Plenary session by Diana Laurillard

This plenary talk discusses the challenges facing the teacher when using digital technology to enhance language learning.

About the session

Supporting the teacher as innovative learning designer

Teachers who wish to update and upgrade their teaching by using learning technologies have some difficult issues to confront, and we have to recognise that teachers deserve far more help with discovering how best to exploit digital methods. The presentation starts from the premise that only teachers have the knowledge, experience, and appropriate context for developing the new forms of pedagogy made possible by digital learning methods. Effective use of learning technology will not come about unless teachers are at the helm of innovation.

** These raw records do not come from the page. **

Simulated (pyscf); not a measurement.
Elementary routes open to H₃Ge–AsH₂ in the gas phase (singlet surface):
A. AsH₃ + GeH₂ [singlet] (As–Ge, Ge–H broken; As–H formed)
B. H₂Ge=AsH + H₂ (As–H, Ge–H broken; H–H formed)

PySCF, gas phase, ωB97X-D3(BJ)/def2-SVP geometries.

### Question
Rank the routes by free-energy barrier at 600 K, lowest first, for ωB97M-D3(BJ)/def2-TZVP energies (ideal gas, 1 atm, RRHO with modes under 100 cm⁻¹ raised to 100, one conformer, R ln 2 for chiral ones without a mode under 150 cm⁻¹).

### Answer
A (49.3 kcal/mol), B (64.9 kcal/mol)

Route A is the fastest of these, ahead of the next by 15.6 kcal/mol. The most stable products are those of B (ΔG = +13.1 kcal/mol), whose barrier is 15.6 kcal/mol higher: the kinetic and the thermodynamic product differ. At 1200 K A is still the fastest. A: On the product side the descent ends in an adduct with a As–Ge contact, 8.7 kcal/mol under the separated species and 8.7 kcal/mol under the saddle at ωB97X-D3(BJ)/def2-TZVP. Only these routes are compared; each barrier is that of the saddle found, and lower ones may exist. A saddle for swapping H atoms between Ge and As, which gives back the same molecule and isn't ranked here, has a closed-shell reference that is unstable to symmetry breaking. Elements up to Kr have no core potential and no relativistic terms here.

In the context of TEFL, digital technologies can enhance the learning experience in so many different ways; through analytical tools, online communication through text, audio and video, multimedia presentations, digital games, virtual reality environments; almost every type of digital technology can enhance some aspect of language learning. There is so much language teachers could do with technology-based innovation. But this is a huge demand on teachers: to discover how to use new types of technology, which are changing continually, alongside delivering more and better teaching also demanded of them. The presentation will argue that we need to pay more attention to supporting the teacher as innovator, and will propose the kinds of tools and resources that are needed to help the language teaching community develop this new specialised knowledge and skill base.

About the speaker

Diana Laurillard is Professor of Learning with Digital Technologies at the London Knowledge Lab, Institute of Education, leading externally-funded research projects on: i) developing a learning design support environment for teachers, and ii) developing software interventions for learners with low numeracy and dyscalculia. This work relates closely to her roles as Pro Director for Open Mode learning, and as a founder member of the Planning Board for the cross-institutional Centre for Educational Neuroscience (IOE, Birkbeck, UCL). Previous roles include: Head of the e-Learning Strategy Unit at the Department for Education and Skills,where she developed the first cross-sector e-learning strategy on Harnessing Technology; Pro-Vice-Chancellor for learning technologies and teaching at The Open University, Visiting Committee on IT at Harvard University and previously worked on the Technology Enhanced Language Learning programme. Current roles include: Royal Society Working Group on Educational Neuroscience, Boards of the Observatory for Borderless HE, Supervisory Council for Fern Universitaet in Hagen, Governing Board of the UNESCO Institute for IT in Education. She has given many international keynote addresses, published in many academic journals and books, and her book Rethinking University Teaching: A conversational framework for the effective use of learning technologies (2002, RoutledgeFalmer) is one of the most widely cited in the field.